THE price of a bushel of wheat rose yet again in the markets of Flanders yesterday presaging a monstrous tribulation and a grave rise in the price of mead, the Lord High Guardian of the King's Purse has warned.
Sir Mervyne de Kinge professed himself aghast as news arrived from Ghent that merchants had exchanged on wheat for six gold florin a bushel, a price not usually seen in trade unless in association with the rare spices of the Orient.
The noble lord forewarned that a time of privation would surely be visited on the kingdom, when the peasant would find himself cast from his wretched midden and the knight dispossessed of his estates by the grubby moneychangers of old Lombard Street.
He said: “Extremeties of the climes have done for the harvest yet again, and giant sea serpents have dragged down the ships of those few mariners who would dare brave the waves to help us bake our daily bread.
“Nor is it just the Isrealite who profits at this time, as you would expect, but the whole merchant class appears arraigned against us like the massed ranks of the Persians against King Leonidis at Thermopylae.
“If there is not some sudden fall in price, a great plague spread by rats, or a new world discovered with bountiful supplies of grain and large fowl with which we can load our tables come Christmastide I fear we are all totally in the shitter. Again.”

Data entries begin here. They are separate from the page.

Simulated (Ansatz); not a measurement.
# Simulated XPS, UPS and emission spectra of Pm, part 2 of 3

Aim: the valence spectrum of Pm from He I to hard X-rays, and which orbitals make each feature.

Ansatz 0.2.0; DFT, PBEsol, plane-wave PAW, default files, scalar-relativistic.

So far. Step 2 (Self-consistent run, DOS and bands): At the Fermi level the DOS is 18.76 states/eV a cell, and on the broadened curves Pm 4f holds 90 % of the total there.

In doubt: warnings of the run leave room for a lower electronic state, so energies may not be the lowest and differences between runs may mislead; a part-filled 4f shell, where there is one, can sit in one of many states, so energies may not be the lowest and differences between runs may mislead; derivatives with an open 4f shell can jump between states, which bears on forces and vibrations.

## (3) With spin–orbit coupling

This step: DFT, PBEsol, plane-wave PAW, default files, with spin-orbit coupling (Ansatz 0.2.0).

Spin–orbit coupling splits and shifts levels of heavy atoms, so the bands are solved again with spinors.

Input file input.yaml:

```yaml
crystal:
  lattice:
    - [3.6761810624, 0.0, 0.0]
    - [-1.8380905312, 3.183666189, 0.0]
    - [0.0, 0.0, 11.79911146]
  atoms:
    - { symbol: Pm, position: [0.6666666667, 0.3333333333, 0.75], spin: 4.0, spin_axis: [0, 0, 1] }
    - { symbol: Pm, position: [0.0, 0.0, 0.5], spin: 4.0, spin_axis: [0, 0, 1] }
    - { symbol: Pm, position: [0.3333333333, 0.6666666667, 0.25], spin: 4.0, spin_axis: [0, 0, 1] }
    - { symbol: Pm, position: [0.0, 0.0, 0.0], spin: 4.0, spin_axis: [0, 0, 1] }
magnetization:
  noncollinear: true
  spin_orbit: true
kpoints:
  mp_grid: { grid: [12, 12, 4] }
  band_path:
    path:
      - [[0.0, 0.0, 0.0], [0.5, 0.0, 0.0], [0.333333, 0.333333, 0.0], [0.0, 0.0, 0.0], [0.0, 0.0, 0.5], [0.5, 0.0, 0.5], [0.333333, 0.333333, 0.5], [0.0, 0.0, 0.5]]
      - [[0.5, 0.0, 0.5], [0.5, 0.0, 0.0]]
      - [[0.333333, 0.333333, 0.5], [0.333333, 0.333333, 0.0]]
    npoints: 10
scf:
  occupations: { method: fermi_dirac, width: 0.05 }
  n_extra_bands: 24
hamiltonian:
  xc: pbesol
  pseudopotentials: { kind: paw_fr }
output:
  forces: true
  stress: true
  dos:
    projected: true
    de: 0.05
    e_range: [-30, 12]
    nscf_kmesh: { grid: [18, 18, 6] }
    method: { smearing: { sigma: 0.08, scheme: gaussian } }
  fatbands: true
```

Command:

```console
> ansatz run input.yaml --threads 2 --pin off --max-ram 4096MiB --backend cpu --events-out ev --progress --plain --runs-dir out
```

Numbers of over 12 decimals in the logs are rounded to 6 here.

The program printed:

Sir Mervyne said a rise in the price of wheat would force up the rates of the money changers and plunge those squires who had foolishly bought their castles at inflated prices into penury and destitution.
He added: “And those knaves who have speculatively bought so many castles purely to rent out to others, against the teachings of the Holy Book, verily I say, in God’s name they will be cast down into the fires of hell to burn for ever and ever. Amen.”